The couple continues expansion since opening last summer

Shirin and Dirk Spangenberg have been game masters at their business Escape Room Park City since opening last June. They added a Halloween-themed room that will be open for the month.
(Carolyn Webber/Park Record)
Escape Room Park City 136 Heber Ave #207 435-604-0556 info@escaperoomparkcity.com

Imagine being trapped in a mine with one hour to escape. There is an exit, but it can only be found using clues that someone else has set. That is a premise to one of the rooms at Escape Room Park City.

The company was launched by Shirin and Dirk Spangenberg, who went to their first escape room in Seattle in 2015. Dirk immediately saw the potential for a new business in Park City. The couple already had entrepreneurial experience launching the recycling company Curb It, but they wanted to do something a little more “fun.”

Escape rooms are live adventure rooms that require players to solve riddles and puzzles in order to unveil the plot of the situation they must “escape.”

Since opening last June, the couple has seen customers from around the globe, and several repeating locals who frequently ask when another room will open.

“People love our rooms so much that they are really mad at us for not having more rooms,” Shirin said.

After so many demands, the Spangenbergs decided to expand from two to three rooms, with a fourth one set to open at the end of the month. The original Mine Trap room takes an hour to complete, the Travel room 45 minutes and a new Halloween-themed one takes an hour. The holiday room will be open until Nov. 5 and is easier than the other two. After then, the couple plans to make it an introductory, rotating holiday room.

“This is a less expensive, quick, fun room,” Shirin said. “It’s not necessarily super clever… It’s kind of instant gratification, so you go from one thing to another to another.”

The Spangenbergs also plan to open a kids’ escape room that caters to their younger guests, which they surprisingly have seen a lot of. Most businesses like theirs attract young adults, but Shirin said there is no demographic that they have not seen.

They cater their rooms to meet the needs of the diverse set of guests, incorporating all learning styles – such as visual and phsycial/kinesthetic — into their clues.

“Everybody is different. Every group is different,” she said. “It’s really fun to see their perception of what they’ve done. We love it.”

The Spangenbergs made every clue in the rooms. The first two rooms each took six months to make, but designing puzzles and clues is what they love, Derk said.

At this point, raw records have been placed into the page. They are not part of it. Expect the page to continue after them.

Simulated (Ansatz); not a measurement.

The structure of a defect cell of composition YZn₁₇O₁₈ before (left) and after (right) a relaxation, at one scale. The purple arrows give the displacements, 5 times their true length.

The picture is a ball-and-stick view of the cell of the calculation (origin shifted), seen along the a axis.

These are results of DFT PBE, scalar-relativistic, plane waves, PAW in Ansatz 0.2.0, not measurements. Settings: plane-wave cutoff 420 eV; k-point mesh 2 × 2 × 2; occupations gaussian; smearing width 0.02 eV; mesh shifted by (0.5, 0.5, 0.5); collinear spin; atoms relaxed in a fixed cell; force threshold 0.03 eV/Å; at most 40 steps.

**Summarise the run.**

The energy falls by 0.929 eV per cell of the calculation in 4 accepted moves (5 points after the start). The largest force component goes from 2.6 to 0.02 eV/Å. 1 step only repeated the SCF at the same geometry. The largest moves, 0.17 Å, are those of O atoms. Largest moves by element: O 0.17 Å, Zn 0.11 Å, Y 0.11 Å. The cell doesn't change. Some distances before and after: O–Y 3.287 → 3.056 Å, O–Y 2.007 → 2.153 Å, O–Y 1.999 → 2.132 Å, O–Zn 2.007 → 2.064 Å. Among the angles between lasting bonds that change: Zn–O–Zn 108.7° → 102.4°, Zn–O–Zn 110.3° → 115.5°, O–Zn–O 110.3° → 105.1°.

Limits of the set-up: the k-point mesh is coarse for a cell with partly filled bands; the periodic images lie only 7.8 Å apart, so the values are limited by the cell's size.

Other escape rooms are often part of franchises that provide clues for them.

“I see something and I’m like, ‘How can I use that as a clue?’” Shirin said. “I’ll be at a gallery or walking down the street and I’ll see something that I think is unique and interesting.”

The clues have to fit with a theme and be logical, solvable and able to be engineered physically.

“Not only do you have to engineer it so that it works, it has to work every time,” Dirk said. “It has to make sense for people and it has to be basically bullet-proof.”

He likes to balance hard brain-teasers with filler, easier clues that boost the player’s confidence so they never get overly frustrated. Dirk said he does not like to trick people, but instead finds joy in seeing them succeed. For each room, there is a game master watching the players, waiting to give them a clue if they need it and announcing how much time is left. Dirk has heard some of his employees cheering the players on in the control room, yelling, “You almost got it!”

“Almost more fun than playing the room is actually listening to people or watching people play the room who are getting into it,” he said. “It’s better than any reality show that you’ve seen.”

Besides adding extra rooms into their current retail space at 136 Heber Ave #207, the company also hopes to expand to a new location in Redstone, Shirin said.

They continue to see the potential of escape rooms for all people – families, couples, friends and co-workers.

“When you figure something out it’s really exciting,” she said. “Everybody has a good time in there.”